AI to Detect How Safe is Your Drinking Water Researchers from IIT Kharagpur have developed an AI-based prediction model for detecting Arsenic pollution in drinking water


Arsenic has been a menace in Eastern India especially along the banks of the Ganga for almost two decades now, putting millions of people at severe health risk. Researchers have been studying the distribution patterns of the contaminated groundwater for years to develop a large-scale ecological and environmental framework addressing this challenge in the region. For the first time, a breakthrough has been achieved. A group of researchers from IIT Kharagpur has successfully predicted the distribution of groundwater arsenic and human health risk in the affected areas using AI algorithms on environmental and geological and human usage parameters.

The researchers have delineated the high and low arsenic zones across the entire delta using artificial intelligence and quantify the number of people exposed. This study which has been published in the international journal Science of The Total Environment, led to the development of probabilistic models of arsenic occurrence, exposure and human health risk assessment within the delta region. The model shows a strong association of ‘surficial aquitard thickness’ and ‘groundwater-fed irrigation’ to regional-scale As-hazard. “Our AI models predict the occurrence of high arsenic in groundwater across more than half of the Ganges River delta, covering more than 25% area extent in each of the 19 out of 25 administrative zones in West Bengal. A total of 30.3 million people are estimated to be exposed to severely high As-hazard within the Ganges River delta,” said lead author of the paper and research scholar Madhumita Chakraborty.
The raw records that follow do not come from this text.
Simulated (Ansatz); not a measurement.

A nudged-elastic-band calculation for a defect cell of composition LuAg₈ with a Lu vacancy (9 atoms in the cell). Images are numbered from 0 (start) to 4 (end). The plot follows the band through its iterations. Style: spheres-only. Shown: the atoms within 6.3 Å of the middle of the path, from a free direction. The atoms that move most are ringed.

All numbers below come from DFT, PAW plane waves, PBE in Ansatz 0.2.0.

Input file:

While the predictive model framework would prove to be vital typically for the identification of drinking water sources in arsenic affected areas of West Bengal, it can be used in other parts of the country, which are also suffering from severe groundwater pollutants, said the researchers. “Eventually, all this information forms the baseline knowledge for the recently initiated Jal Jeevan Mission of the Government of India. The mission is based on providing safe drinking water to every household of the country within 2024 and the outcome of this provides the information for the location of safe groundwater, which is the primary source of drinking water for most of India,” opined the research lead Prof. Abhijit Mukherjee at IIT Kharagpur’s Dept. of Geology and Geophysics.

It is to be noted that Eastern India and Bangladesh, which source more than 80% of its drinking water from groundwater sources, are coping with this issue of naturally-sourced arsenic mass poisoning. The studies conducted until now were unable to offer an effective model for policy decisions due to the delineation of the local extent and geochemical mechanisms for arsenic pollution. The researchers from IIT Kharagpur thus opted for AI which is now being used across the world to successfully model the distribution of groundwater contaminants.
“Such successful use of artificial intelligence in geoscience enables us to find answers and build prima-facie understanding before further detailed field-based investigation or validation. However, such regional-scale models do not completely eliminate the need for field investigation in many cases; especially for groundwater contaminants like arsenic which is known to exhibit well-to-well variability in concentration,” added Prof. Mukherjee.